You must be near juice receptacles at all times

I discovered almost instantly that my nephews like juice. In fact, they seem to be dangerously close to dehydration on a permanent basis. When we arrived in Gdansk, I stocked up on juice and water for the apartment, and all was good. It wasn’t so good when we were outside.

One of the stresses of the trip was being asked for juice in a strange city I’d never been in before. This makes it a challenge to answer questions about where juice might be purchased with any kind of authority. Even when we did find a store, it didn’t necessarily sell something they all liked. Eight-year-olds don’t want iced green tea, it appears. And 12-year-olds don’t like fizzy juice. On the odd occasion we found something suitable for everyone, I’d turn my back for three seconds and it was gone.

Children are thirsty. All of the time. And for the five minutes they’re not thirsty, they need the toilet. It’s a battle you can’t win.

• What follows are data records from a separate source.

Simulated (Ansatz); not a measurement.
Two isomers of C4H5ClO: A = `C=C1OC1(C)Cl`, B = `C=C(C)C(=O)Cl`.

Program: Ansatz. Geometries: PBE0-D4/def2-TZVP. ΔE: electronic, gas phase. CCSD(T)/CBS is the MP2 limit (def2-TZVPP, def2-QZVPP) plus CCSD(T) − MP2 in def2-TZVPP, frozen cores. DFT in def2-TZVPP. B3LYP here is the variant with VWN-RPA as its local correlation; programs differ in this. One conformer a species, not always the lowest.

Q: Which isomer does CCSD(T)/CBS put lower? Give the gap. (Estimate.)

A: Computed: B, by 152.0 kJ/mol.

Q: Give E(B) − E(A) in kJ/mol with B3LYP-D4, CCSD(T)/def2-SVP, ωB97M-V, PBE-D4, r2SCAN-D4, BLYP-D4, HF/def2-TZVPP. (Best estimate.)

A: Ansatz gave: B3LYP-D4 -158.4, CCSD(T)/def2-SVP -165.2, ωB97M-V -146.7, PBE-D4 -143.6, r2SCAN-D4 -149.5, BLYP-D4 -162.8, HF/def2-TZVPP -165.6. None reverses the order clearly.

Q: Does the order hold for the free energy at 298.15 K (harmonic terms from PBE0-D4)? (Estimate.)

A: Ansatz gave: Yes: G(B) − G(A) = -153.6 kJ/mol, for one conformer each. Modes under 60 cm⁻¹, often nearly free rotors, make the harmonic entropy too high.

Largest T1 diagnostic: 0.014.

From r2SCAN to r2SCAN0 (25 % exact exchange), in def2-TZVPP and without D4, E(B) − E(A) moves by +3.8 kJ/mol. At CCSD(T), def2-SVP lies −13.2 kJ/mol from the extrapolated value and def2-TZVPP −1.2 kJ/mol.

Calvin and Keir at Hard Rock Cafe. HRC sells a range of lovely juices to suit everyone…

Finding a restaurant that serves something they all like is impossible

I had zero clue that feeding three children three times a day would be so hard. In my head, I’d take them out, they’d eat, we’d leave. How naive I was. My eldest nephew eats anything. The other two, however, were far harder to please.

One day, I ended up paying for lunch in three separate restaurants. We were making our way to the tram station one morning when my middle nephew, Ethan, pointed out a McDonald’s. I immediately bundled them all in the door and started taking orders. After a few minutes, Ethan informed me he won’t actually eat McDonald’s. Why he pointed it out to me is a matter currently being investigated by the FBI. Anyway, by the time I found out, it was too late. My other two nephews had already decided what they wanted. So I placed an order.

After McDonald’s and a trip to JumpCity, we went to KFC. This is my Ethan’s favourite fast-food place so clearly, I was on to a winner. As I rose to place his order, Keir and Cavin decided they were also a tad peckish and would very much like burgers and fries. I placed an order in English with a Polish-speaking server and hoped for the best.  When I collected the food, Ethan quickly informed me (mostly by the look on his face) that he didn’t like his meal. As it turns out, Polish KFC is *very* different from the stuff you get in Scotland.

We’d now been to two restaurants, bought different five lunches (plus two large coffees for me because OMG the stress), and Ethan hadn’t eaten a thing. I eventually bought him a chocolate croissant from the grocery store next to the apartment because he was looking pale and gaunt from hunger. His brothers were delighted, though. I believe they’ll always treasure the memory of the magical day they had lunch in McDonald’s and KFC.

You will be asked ‘are we nearly there yet?’ every three seconds until you reach your destination

I bundled my little explorers on many a tram in Gdansk. It’s a cheap and efficient way to travel to the Northern ends of the city, so it was perfect for us (and by ‘us’ I mean ‘my bank account’). What I didn’t take into account, though, was how often I’d be asked about how long the journey would take.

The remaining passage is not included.